The constitutional question that the U.S. Supreme Court has agreed to decide in Seila Law is whether the CFPB’s single-director-removable-only-for-cause structure violates separation of powers. A ruling by the Supreme Court that separation of powers requires the President to be able to remove the CFPB Director without cause would not impact either the OCC or HUD.
The National Bank Act contains no “for cause” limit on the President’s ability to remove the Comptroller of the Currency. 12 U.S.C. § 2 provides:
The Comptroller of the Currency shall be appointed by the President, by and with the advice and consent of the Senate, and shall hold his office for a term of five years unless sooner removed by the President, upon reasons to be communicated by him to the Senate.
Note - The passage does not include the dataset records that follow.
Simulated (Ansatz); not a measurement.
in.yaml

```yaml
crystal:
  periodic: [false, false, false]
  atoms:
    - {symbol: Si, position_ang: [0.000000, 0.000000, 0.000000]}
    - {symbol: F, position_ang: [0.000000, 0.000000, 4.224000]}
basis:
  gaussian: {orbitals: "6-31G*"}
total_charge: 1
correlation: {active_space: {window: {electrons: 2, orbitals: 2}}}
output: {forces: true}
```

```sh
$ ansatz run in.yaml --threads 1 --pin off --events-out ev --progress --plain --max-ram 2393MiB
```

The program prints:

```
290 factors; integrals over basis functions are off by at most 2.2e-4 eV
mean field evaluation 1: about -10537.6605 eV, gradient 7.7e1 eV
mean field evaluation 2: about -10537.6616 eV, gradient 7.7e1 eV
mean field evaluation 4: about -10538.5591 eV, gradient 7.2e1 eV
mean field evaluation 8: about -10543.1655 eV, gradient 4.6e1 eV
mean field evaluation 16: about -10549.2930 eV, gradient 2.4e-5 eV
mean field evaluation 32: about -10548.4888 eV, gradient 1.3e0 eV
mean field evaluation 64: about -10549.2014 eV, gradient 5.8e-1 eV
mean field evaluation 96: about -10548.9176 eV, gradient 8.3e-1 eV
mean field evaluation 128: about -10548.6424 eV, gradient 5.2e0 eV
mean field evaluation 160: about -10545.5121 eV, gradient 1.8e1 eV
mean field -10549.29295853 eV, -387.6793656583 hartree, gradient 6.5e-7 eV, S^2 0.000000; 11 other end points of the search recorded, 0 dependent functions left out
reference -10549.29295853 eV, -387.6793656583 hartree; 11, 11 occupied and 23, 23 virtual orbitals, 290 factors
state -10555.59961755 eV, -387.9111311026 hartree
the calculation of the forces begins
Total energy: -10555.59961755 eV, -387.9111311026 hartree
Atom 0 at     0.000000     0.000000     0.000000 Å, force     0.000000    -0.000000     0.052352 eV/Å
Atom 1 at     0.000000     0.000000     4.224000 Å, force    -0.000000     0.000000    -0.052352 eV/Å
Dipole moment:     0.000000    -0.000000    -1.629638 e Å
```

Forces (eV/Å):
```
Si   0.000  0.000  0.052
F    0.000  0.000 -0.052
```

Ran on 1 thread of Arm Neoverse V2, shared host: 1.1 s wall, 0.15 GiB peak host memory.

The Department of Housing and Urban Development Act, which created HUD, does not address the President’s authority to remove HUD’s Secretary. 42 U.S.C. § 3532 provides only that:
There shall be at the head of the Department a Secretary of Housing and Urban Development…who shall be appointed by the President by and with the advice and consent of the Senate.
Because HUD’s Secretary is a member of the President’s cabinet, however, it appears the Secretary can be removed by the President without cause. In its en banc decision holding that the CFPB’s structure is constitutional, the D.C. Circuit stated:
Our decision to sustain the challenged for-cause provision cannot reasonably be taken to invite Congress to make all federal agencies (or various combinations thereof) independent of the President. The President’s plenary authority over his cabinet and most executive agencies is obvious and remains untouched by our decision.